Drunk-driving strategy showing positive results

Alcohol-related traffic fatalities in metro-area Guadalajara have fallen to 31 in the first eights months of this year, compared to 134 in the same period in 2016.

pg6aOfficials from the Jalisco Transportation Department (Semov) say its nightly drunk-driving checks are the chief reason for this substantial drop in deadly accidents.

“We are now in the fourth year of the program in the current administration, and the Salvando Vidas program is bearing fruit,”Carlos Alvarado Ron, Semov’s director of Traffic Security, said this week.

The measure is also having an effect outside Guadalajara, he noted. Alcohol-related deaths in the rest of the state dropped from 104 to 44 during the same period, Ron said.

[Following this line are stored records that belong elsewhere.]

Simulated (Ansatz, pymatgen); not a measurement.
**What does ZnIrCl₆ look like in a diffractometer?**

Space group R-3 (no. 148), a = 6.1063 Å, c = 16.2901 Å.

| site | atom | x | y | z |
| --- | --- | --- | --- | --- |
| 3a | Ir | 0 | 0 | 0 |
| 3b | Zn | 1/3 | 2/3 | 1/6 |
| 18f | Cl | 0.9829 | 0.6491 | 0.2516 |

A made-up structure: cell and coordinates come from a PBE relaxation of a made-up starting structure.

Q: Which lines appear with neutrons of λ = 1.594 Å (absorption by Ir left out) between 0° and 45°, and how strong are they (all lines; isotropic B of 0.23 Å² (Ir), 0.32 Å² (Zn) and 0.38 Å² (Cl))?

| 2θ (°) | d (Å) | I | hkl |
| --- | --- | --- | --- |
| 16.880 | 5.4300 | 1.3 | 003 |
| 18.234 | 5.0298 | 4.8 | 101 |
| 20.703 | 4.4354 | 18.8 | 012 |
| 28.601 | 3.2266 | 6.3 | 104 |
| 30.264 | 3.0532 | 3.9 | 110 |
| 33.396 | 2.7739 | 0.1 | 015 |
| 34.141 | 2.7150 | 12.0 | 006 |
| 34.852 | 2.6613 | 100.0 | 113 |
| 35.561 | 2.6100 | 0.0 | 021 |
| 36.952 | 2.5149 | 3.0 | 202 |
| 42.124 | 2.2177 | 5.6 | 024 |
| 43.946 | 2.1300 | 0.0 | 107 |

The checkpoints are now being set up regularly in provincial regions of Jalisco, including the Lake Chapala area, which is heavily frequented by party-going young people at weekends.

The tough measures seem to be resonating most of all with young people, Ron revealed.   More people in the 30-49 age bracket now fail the breath tests than in the 18-29-year-old category, as was the case when the checks began. (The rise of Uber taxis – popular with the young – may also have something to do with this change.)

During the last four years, 17,369 drivers have failed the breath test and were taken to the lock-up (Curva) in Zapopan to spend up to 24 hours behind bars. In the same period, 10,613 fines were issued to motorists who tested over the limit.  Of the 27,982 people sanctioned, only 3,059 were women.

A total of 1,232,000 tests have been given to drivers since the start of 2013.